The concept of fairness in financial lending is thorny, with banks frequently accused of using deceptive or abusive practices. Add machine-learning algorithms into the mix and things can get downright dicey. 

How can a financial institution guarantee that its artificial intelligence is making fair determinations? And what if a rejected borrower asks for the reason she was turned down by the algorithm?

A team of students in the computational science and engineering master’s program offered by the Institute for Applied Computational Science (IACS) at the Harvard John A. Paulson School of Engineering and Applied Sciences dove into these knotty questions during a semester-long project with Square Capital.

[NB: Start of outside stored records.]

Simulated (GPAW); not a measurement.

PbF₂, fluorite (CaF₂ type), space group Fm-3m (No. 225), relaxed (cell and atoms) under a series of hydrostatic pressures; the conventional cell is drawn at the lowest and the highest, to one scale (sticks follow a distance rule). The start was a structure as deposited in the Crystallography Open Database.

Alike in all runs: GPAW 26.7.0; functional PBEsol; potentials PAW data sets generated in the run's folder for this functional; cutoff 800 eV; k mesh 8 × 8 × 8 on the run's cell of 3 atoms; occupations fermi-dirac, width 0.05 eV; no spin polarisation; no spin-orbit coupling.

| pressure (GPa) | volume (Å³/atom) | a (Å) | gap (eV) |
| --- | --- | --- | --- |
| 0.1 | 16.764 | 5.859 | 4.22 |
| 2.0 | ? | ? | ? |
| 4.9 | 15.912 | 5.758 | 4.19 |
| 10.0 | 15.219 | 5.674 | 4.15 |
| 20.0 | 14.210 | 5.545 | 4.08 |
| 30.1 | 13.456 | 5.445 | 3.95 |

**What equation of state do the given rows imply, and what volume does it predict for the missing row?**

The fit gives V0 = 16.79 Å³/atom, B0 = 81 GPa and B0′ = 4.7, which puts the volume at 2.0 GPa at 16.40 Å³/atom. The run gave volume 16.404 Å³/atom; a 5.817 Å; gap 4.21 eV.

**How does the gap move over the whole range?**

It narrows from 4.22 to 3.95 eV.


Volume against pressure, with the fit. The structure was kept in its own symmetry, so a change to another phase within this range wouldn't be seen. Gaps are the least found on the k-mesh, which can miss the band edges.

The team, comprised of Paul Blankley, S.M. ’18, Camilo Fosco, M.E. ’19, Ryan Janssen, S.M. ’18, and Donghun Lee, M.E. ’19, developed a tool that analyzes the interpretability and fairness of machine-learning models with Square.

“Square can achieve a lot higher accuracy using a machine-learning model than having humans look at everything,” Blankley said. “But without interpretability—without the ability to give a reason behind a decision—you wouldn’t be able to use these high-accuracy models in these types of sensitive situations.”

Students (from left) Paul Blankley, S.M. ’18, Camilo Fosco, M.E. ’19, Donghun Lee, M.E. ’19, and Ryan Janssen, S.M. ’18, developed a tool that analyzes the interpretability and fairness of machine-learning models.

A machine-learning model’s interpretability is centered on the features that were influential in its decision about a specific observation, Blankley said. The students evaluated interpretability using several different computational approaches. One technique, input gradients, involves studying the derivatives in the model, with respect to the data inputs, to ascertain the relative importance of each feature.

Without the ability to give a reason behind a decision—you wouldn’t be able to use these high-accuracy models in these types of sensitive situations.

Showing which features are most influential—the borrower’s credit score or loan amount, for instance—not only enables the lender to offer reasons for a loan decision, it could also show that a model is acting strangely. For example, if a completely unrelated feature in the data is heavily weighted—like marital status or zip code—it would be a clue that something is wrong with the model, Blankley said.

To tackle the issue of fairness, the students utilized statistical tests that compared the decisions the model made for the general population with the decisions it made for a certain protected class of individuals.

“One of the main problems is that all data we have today is inherently biased,” Fosco said. “There are some situations where these models are trained on a certain set of data points that show a bias towards a particular class, which is going to affect the results.”

For example, one of the tests, statistical parity, reveals the proportion of positive cases for a protected class versus the proportion for the general population. In a model that is fair, that proportion should be as close as possible.

The students combined the tools they developed into a dashboard that enables users to input a machine-learning model and a dataset, then receive a report grading the model’s fairness and listing the top features that were most significant in the algorithms’ determinations. The dashboard is model agnostic, so it could be used with any machine-learning algorithm and any set of data, Blankley said.

The biggest challenge the students faced in building the dashboard was defining the scope for the project and choosing the specific tools, reports, and graphs to include, he said. They carefully chose interpretability and fairness tests based on which ones would provide the most useful results for Square, Fosco added.

Distilling the complexity of a machine-learning algorithm into a simple dashboard that could be understood by users was also challenging, since a typical model uses more than 150 dimensions, far more than a human mind can comprehend, Janssen said. Collapsing all that information into a single-page report enables a user to actually understand what is happening inside the “black box” of a machine-learning model.

In addition to helping a company like Square determine fairness, the dashboard could also serve as an effective debugging tool for algorithms used in any number of different situations.

“Increasingly, these machine-learning models are becoming parts of our everyday lives. They are popping up in many businesses and industries, and we are only going to see more in the future,” Janssen said. “But for all their sophistication, with machine-learning models, it is often very difficult to understand why they make the decisions they make. Our system aims to improve that.”